I have a model denoted by f()
,
Suppose the target is t
, f(x1) = y1
and f(x2) = y2
and my loss is defined as
loss = mse(y1,y2) + mse(y2,t)
Since both y1
and y2
reguires grad, I have received error such as
one of the variables needed for gradient computation has been modified by an inplace operation
My understanding is that, suppose I evaluate y1 first, the graph has been changed upon my evaluation of y2. Should I fix some tensor such as ,e.g., y1_no_grad = y1.detach().numpy()
and then use
loss = mse(y1_no_grad,y2) + mse(y2,t)
?
However, I still receive error Can't call numpy() on Tensor that requires grad. Use tensor.detach().numpy()

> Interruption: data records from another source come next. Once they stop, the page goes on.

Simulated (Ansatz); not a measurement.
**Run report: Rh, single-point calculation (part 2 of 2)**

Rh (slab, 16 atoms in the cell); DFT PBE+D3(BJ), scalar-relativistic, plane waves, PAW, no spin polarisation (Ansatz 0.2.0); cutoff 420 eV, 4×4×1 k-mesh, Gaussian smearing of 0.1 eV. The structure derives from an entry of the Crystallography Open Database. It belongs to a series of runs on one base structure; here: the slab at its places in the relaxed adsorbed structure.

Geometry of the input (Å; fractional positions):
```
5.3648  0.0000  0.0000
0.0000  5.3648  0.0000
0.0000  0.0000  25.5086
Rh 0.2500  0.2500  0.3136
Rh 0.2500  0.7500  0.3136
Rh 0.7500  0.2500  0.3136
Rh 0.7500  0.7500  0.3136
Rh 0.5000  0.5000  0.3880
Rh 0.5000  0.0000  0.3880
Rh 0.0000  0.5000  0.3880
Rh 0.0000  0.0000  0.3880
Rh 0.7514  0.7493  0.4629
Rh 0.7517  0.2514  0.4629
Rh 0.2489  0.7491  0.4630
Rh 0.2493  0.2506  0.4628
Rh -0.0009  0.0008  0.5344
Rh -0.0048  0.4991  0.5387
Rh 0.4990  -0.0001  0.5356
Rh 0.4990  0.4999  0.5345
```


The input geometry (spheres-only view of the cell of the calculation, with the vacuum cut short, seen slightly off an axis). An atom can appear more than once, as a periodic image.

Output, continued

, which I am not sure if it is because y1_no_grad is a numpy array while y2 is a tensor.
Update:
I realized my problem afterwards. It was due to that I created multiple loss tensors and that I backwarded one loss tensor first which changed the parameters in-place. This caused error when I wanted to backward another loss tensor.
E.g.
f(x1) = y1
f(x2) = y2
f(x3) = y3
...
f(xn) = yn
f(x) = y
for i in range(n):
optimizer.zero_grad()
loss = mse(y,yi) + mse(yi,t)
loss.backward()
optimizer.step()
To me the solutions are either:
1.accumulate the loss tensors before doing backward , i.e.
for i in range(n):
loss = mse(y,yi) + mse(yi,t)
loss.backward()
optimizer.step()
2.Evaluate again before each backward, i.e.:
for i in range(n):
optimizer.zero_grad()
y = f(x)
yi = f(xi)
loss = mse(y,yi) + mse(yi,t)
loss.backward()
optimizer.step()